Mounting evidence of a flawed death penalty system is worth reviewing:
For every execution carried out in California in the past 15 years, seven death sentences were set aside because of judicial errors, according to a newspaper study. Judges, prosecutors, even defense lawyers are making mistakes.
A Columbia University study, “A Broken System, Part II: Why There Is So Much Error in Capital Cases, and What Can Be Done About It,” concludes that the nation’s death penalty system is “collapsing under the weight” of errors.
A review of death penalty judgments over a 23-year period found a national error rate of 68 percent. We’re getting it wrong two out of every three times.
That’s why Salinas residents should applaud the bold stand taken by their city council members for a moratorium. It’s not taken for or against the death penalty, but in support of an immediate halt to injustice and wrongful death.
Of the 50 states, California has the most inmates on death row — 600. Ten inmates have been executed since the state reinstituted the death penalty in 1978. Five Monterey County convicts are now on death row.

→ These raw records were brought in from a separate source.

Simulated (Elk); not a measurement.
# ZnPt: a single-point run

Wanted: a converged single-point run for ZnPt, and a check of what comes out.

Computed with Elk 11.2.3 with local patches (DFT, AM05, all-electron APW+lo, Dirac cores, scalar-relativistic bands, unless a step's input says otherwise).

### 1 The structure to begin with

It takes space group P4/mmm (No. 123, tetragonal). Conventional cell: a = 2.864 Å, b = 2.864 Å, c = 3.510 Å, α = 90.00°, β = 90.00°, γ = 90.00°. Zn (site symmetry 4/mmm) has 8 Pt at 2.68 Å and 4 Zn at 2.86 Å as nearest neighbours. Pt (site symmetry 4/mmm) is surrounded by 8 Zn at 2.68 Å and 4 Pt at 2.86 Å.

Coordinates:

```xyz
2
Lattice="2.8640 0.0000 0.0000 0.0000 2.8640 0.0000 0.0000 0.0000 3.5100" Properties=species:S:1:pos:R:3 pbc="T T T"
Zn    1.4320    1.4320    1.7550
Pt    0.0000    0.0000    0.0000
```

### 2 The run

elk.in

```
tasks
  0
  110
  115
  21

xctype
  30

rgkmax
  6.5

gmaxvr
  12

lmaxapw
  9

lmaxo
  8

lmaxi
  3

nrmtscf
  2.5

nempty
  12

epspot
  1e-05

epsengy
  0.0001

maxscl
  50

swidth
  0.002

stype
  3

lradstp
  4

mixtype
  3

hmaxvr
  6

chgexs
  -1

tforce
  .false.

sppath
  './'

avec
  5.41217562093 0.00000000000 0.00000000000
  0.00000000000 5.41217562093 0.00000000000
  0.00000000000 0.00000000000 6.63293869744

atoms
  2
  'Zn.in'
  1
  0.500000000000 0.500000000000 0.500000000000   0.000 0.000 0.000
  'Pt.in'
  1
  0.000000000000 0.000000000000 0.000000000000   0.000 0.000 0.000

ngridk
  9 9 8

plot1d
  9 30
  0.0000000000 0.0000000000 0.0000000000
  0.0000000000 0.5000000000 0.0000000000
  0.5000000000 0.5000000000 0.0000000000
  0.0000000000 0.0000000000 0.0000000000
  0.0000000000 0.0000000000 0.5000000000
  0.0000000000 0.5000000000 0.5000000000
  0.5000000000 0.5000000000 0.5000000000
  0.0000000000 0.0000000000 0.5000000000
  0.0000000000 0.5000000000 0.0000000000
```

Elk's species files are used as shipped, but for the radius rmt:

Arguably, some of these inmates deserve to be there and, as the evidence shows, some of them don’t. California’s execution process is replete with errors and inconsistencies. Gov. Gray Davis, who supports the death penalty, is being urged to call for a moratorium. He must abide by the will of reasonable citizens — and city councils — who may disagree with him but who see the need for action.
Moratorium supporters cross the political spectrum from liberal to moderate to conservative. The moratorium campaign was launched in January 2002 when Illinois Republican Gov. George Ryan stopped executions there.
In Salinas, the City Council has shown the political courage to join the chorus of voices that say there is no room for error when carrying out the death penalty.
For that, give them credit for doing the right thing — urging a halt to executions until a broken system is fixed.